In a start-up operation as a stage preceding the regular operation to 
increase the zone temperatures of the respective zones 1a, 1b, 1c to the 
predetermined temperatures with no painted objects 2 present in the 
furnace yet, the gas passage opening and shutting dampers De of the 
furnace interior exhaust gas passages 8a, 8b, 8c of the respective zones 
1a, 1b, 1c are closed to stop the exhaust gases from the respective zones 
1a, 1b, 1c, thereby to expedite start-up of the zone temperatures. On the 
other hand, the gas passage opening and shutting dampers Df of the hood 
exhaust gas passages 23a, 23b are opened, whereby the hood exhaust fans Ff 
cause the gases ZA' collected by the hoods 22a, 22b (i.e. gases not 
containing paint solvent vapor yet) to be discharged to a fixed discharge 
location through the hood exhaust gas passages 23a, 23b. 

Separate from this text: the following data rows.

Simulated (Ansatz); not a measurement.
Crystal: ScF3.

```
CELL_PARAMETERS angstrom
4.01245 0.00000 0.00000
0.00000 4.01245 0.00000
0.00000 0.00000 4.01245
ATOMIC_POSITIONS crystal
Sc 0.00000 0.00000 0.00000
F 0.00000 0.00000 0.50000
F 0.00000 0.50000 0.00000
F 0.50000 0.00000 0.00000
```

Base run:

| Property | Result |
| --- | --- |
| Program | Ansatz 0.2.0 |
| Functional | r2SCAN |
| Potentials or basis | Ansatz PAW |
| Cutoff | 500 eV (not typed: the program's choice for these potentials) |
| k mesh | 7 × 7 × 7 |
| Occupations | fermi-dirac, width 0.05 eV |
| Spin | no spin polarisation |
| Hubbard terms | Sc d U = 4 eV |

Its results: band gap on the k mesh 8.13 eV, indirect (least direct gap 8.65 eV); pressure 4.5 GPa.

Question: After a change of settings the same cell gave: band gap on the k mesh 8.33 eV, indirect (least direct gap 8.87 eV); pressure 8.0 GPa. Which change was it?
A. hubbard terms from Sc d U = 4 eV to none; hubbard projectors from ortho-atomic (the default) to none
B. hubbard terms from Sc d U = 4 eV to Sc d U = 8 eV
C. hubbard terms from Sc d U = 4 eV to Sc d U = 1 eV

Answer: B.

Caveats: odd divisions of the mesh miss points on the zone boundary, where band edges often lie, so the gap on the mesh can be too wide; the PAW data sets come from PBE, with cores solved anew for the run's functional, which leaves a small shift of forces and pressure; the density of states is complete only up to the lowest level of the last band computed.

24a, 24b in the drawing denote panel heaters for preventing the paint 
solvent vapor in the furnace interior gases from condensing on ceilings 
adjacent the inlet and outlet of the furnace. By preventing condensation 
of the paint solvent vapor with theses panel heaters 24a, 24b, a situation 
is avoided where condensed paint solvent drips on the painted objects 2 to 
lower paint film quality. Moreover, this assures that paint solvent vapors 
adjacent the inlet and outlet of the furnace are promptly collected along 
with the furnace interior gases ZA' by the hoods 22a, 22b and transmitted 
to the exhaust cleaning device 12. 
The panel heaters 24a, 24b employed are the hot gas heat source type to 
pass heat source hot gases through inner gas passages 1a, 1b. For the 
panel heater 24a at the furnace inlet, part of the hot gas PA' transmitted 
through the radiator circulating gas passage 20 from the combustion type 
radiator heating device 19a to the radiator panels 7 is supplied as heat 
source hot gas to the inner gas passage 1a of panel heater 24a The gas 
having passed through the inner gas passage ia of panel heater 24a is 
joined to the gas PA outputted from the radiator panels 7. For the panel 
heater 24b at the furnace outlet, part of the hot gas RA' supplied to the 
gas supply chamber 5c in the second heat retaining zone 1c is supplied as 
heat source hot gas to the inner gas passage ib of panel heater 24b. The 
gas having passed through the inner gas passage ib of panel heater 24b is 
joined to the gas ZA withdrawn from the zone 1c through the exhaust 
opening 6c. 
FIG. 2 shows a specific inner structure of the first and second heat 
retaining zones 1b, 1c. As shown in FIG. 2, a pair of gas supply chambers 
5b, 5c extending in the direction of transport of the painted objects 2 
are arranged at opposite, left and right ends in the zone bottom. Each of 
these gas supply chambers 5b, 5c defines, as the hot gas supply openings 
4, upward supply openings 4a for blowing hot gas RA' upward along a 
furnace wall, and oblique supply openings 4b for blowing hot gas RA' 
obliquely upward toward the right and left center in the zone. 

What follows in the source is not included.